Twisting prisms : Do all polygon prisms behave in the same manner? https://ift.tt/37VNuKy

Defining the process of twisting a prism : Twisting the top face of a prism with no walls.

The prism can show these two behaviors while getting twisted :

1. An ideal prism(side length not constant) will simply have it's face twisted with no other change,
2. A real scenario where the side length is constant and hence there is a slight compression perpendicular to the top face,

For this post I am concerned about the second point i.e when the side length is constant.

Some more examples I constructed-

I am providing the link of a google drive folder where I have uploaded the geogebra files so you guys can experiment with them.

As I was constructing these, I noticed that the length all the figures were getting compressed was equal (the polygons had equal radii, and the side length was also equal). I did it only till Pentagon

1. so I hypothesize that it will be equal for every regular polygon given the radius and the side length are equal. Is my hypothesis correct? If yes how to prove it?

I noticed another thing- every 180° rotation resulted in the first intersection for every polygon prism not depending on the radius/side length. I tried thinking a lot about it but wasn't able to visualize it,

2. why does the first intersection happens after rotating 180°?
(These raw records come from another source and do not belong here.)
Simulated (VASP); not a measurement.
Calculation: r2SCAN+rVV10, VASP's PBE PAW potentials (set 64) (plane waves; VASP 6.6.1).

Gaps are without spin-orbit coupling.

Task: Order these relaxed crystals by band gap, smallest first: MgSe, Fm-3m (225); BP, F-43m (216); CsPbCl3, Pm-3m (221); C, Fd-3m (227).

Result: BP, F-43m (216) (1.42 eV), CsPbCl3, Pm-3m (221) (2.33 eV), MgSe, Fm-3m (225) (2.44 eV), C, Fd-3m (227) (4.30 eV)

My last but not the least question:

3. how can we find the relation between the angle by which the top face gets twisted and the changing angle between the polygon side and the side length i.e

In the process of construction, I found out the locus of the vertices : taking the example of a square prism the vertex $\text{B}_1$ follows : $$x=\sqrt{l^2 - (r\cos (\phi + \pi /2)-h)^2 - (r\sin (\phi + \pi /2)-k)^2}-m \\ y=r\cos(\phi +\pi /2) \\ z=r\sin(\phi + \pi /2) \\ \text{the prism is along x axis}\\ \text{ $(m,h,k)$ are the $x,y,z$ coordinates of $ \text{A}_1 $respectively} \\ \text{ $\phi$ is the angle by which the top face is getting rotated.} \\ \text{ $r,l$ are the radius and length of the prism respectively.}$$ Note that I have added a + $\pi /2$ in the angle to denote the initial coordinate of the vertex.

Thank you for reading my long question, I will appreciate all answers/comments :)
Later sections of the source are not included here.